Release Notes – Release 1.3¶

Key Features and Enhancements¶

[pyTorch] Added support for deferred parameter initialization in several Transformer Engine modules via the device="meta" parameter:
- Linear
- LayerNorm
- RMSNorm
- LayerNormLinear
- LayerNormMLP
- MultiheadAttention
- TransformerLayer
[pyTorch] Added support for CPU offloading of weights and activations for tensors saved for the backward pass for additional memory savings.
[pyTorch] Added an additional attn_input_format parameter to TransformerLayer for the layout of the QKV tensor.
[pyTorch] Added support for non-tensor values of the forward parameter when using the checkpoint API call.
[PaddlePaddle] Added support for sequence parallelism.
[PaddlePaddle] Optimized memory usage for pipeline parallel training.
[JAX] Added support for grouped query attention (GQA).

[pyTorch] In LayerNormLinear and Linear, unused copies of weight and bias tensors were not deleted for the case when Q, K, and V tensors are fused.
[pyTorch] Faulty usage of pipeline parallelism with the FusedAttention backend.
attention_type was not correctly passed from the MultiheadAttention call to the DotProductAttention call.
[pyTorch] Fused DPA backend reported bogus NaN errors during the backward pass.
[pyTorch] Crashes when running with PyTorch v2.0.1.
[JAX] Crashes when training in FP8 + FSDP.
[pyTorch] Statistics could be computed incorrectly when training with FP8 in recent versions of pyTorch. For details see https://github.com/NVIDIA/TransformerEngine/issues/600.

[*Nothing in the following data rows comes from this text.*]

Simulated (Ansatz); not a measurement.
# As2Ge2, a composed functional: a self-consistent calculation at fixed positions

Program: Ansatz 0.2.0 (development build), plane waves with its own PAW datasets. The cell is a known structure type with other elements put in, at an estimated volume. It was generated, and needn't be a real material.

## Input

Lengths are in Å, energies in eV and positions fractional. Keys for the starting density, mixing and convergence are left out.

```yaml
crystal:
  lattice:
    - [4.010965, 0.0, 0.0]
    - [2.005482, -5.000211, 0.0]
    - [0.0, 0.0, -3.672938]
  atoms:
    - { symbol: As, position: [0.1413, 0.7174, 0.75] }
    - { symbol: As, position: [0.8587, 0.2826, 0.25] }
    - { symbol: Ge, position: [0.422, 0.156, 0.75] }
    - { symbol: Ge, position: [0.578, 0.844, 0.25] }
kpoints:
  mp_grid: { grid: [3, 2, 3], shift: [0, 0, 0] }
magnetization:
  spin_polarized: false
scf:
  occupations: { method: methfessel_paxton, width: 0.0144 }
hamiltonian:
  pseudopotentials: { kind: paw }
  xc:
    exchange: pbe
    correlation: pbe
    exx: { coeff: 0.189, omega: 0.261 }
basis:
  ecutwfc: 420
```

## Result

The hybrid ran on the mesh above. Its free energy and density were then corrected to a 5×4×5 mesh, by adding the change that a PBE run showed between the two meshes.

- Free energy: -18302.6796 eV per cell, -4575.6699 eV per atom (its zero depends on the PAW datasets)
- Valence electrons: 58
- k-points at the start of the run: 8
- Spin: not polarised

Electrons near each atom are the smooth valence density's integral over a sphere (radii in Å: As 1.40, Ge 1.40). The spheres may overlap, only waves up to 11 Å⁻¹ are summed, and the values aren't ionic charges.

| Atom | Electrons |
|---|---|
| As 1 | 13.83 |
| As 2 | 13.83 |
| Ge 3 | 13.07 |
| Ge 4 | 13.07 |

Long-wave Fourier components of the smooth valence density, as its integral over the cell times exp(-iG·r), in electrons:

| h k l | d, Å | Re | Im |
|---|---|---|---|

FlashAttention v2, which is a dependency of this release of Transformer Engine, has a known issue with excessive memory usage during installation (https://github.com/Dao-AILab/flash-attention/issues/358). You can work around this issue by setting the environment variable MAX_JOBS=1 during Transformer Engine installation.
[pyTorch] FlashAttention v2.1 changed the behavior of the causal mask when performing cross-attention (see https://github.com/Dao-AILab/flash-attention#21-change-behavior-of-causal-flag for reference). In order for Transformer Engine to keep the consistent behavior between versions and backends, FlashAttention is disabled for this use case (cross attention with casual masking) when 2.1+ version of FlashAttention is installed.

FlashAttention v1 is no longer supported in Transformer Engine. The minimum required version is v2.0.6.